Silent Policy: A silent policy will take effect 24 hours before this assignment is due, i.e. no question about this assignment will be answered, whether it is asked on the discussion board, via email or in person.
Late Policy: 10% per day after the use of 3 grace days.
Overview: Assignment #2 asks you to implement four agents for the Pacman assignment as well as an improved evaluation function.
Total Marks: This assignment has a total of 62 marks (50 programming + 12 written) and represents 11% of the course grade.

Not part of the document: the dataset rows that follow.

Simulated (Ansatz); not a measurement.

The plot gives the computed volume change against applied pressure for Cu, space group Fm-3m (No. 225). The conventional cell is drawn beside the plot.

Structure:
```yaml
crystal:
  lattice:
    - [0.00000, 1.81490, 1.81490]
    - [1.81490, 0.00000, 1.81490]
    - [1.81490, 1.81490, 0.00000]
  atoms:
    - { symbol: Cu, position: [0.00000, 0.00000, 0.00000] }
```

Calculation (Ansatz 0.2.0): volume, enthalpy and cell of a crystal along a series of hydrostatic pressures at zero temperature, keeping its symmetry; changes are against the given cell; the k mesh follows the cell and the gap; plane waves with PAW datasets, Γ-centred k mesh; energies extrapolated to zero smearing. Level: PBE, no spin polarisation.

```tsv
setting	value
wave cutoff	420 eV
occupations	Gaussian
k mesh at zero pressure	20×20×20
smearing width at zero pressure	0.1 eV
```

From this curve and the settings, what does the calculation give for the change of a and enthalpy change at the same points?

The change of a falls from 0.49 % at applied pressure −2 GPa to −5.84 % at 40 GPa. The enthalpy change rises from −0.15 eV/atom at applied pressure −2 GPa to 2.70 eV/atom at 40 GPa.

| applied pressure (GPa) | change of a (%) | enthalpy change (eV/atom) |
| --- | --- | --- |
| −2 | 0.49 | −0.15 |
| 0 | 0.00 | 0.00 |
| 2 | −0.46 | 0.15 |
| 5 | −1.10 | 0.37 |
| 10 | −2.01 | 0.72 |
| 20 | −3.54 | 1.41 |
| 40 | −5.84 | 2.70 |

What to hand in on paper: Nothing.
What to submit electronically: You must submit your assignment electronically. Download the assignment files from the A2 web page. Modify multiAgents.py appropriately so that it solves the problems specified in this document. You will submit the following files:
How to submit: If you submit before you have used all of your grace days, you will submit your assignment using MarkUs. Your login to MarkUs is your teach.cs username and password. It is your responsibility to include all necessary files in your submission. You can submit a new version of any file at any time, though the lateness penalty applies if you submit after the deadline. For the purposes of determining the lateness penalty, the submission time is considered to be the time of your latest submission. More de-tailed instructions for using Markus are available at: http://www.teach.cs.toronto.edu/~csc384h/
Make certain that your code runs on teach.cs using python3 (version 3.7) using only standard im-ports. This version is installed as python3 on teach.cs. Your code will be tested using this version and you will receive zero marks if it does not run using this version.
Do not add any non-standard imports from within the python file you submit (the imports that are already in the template files must remain). Once again, non-standard imports will cause your code to fail the testing and you will receive zero marks.
Do not change the supplied starter code. Your code will be tested using the original starter code, and if it relies on changes you made to the starter code, you will receive zero marks.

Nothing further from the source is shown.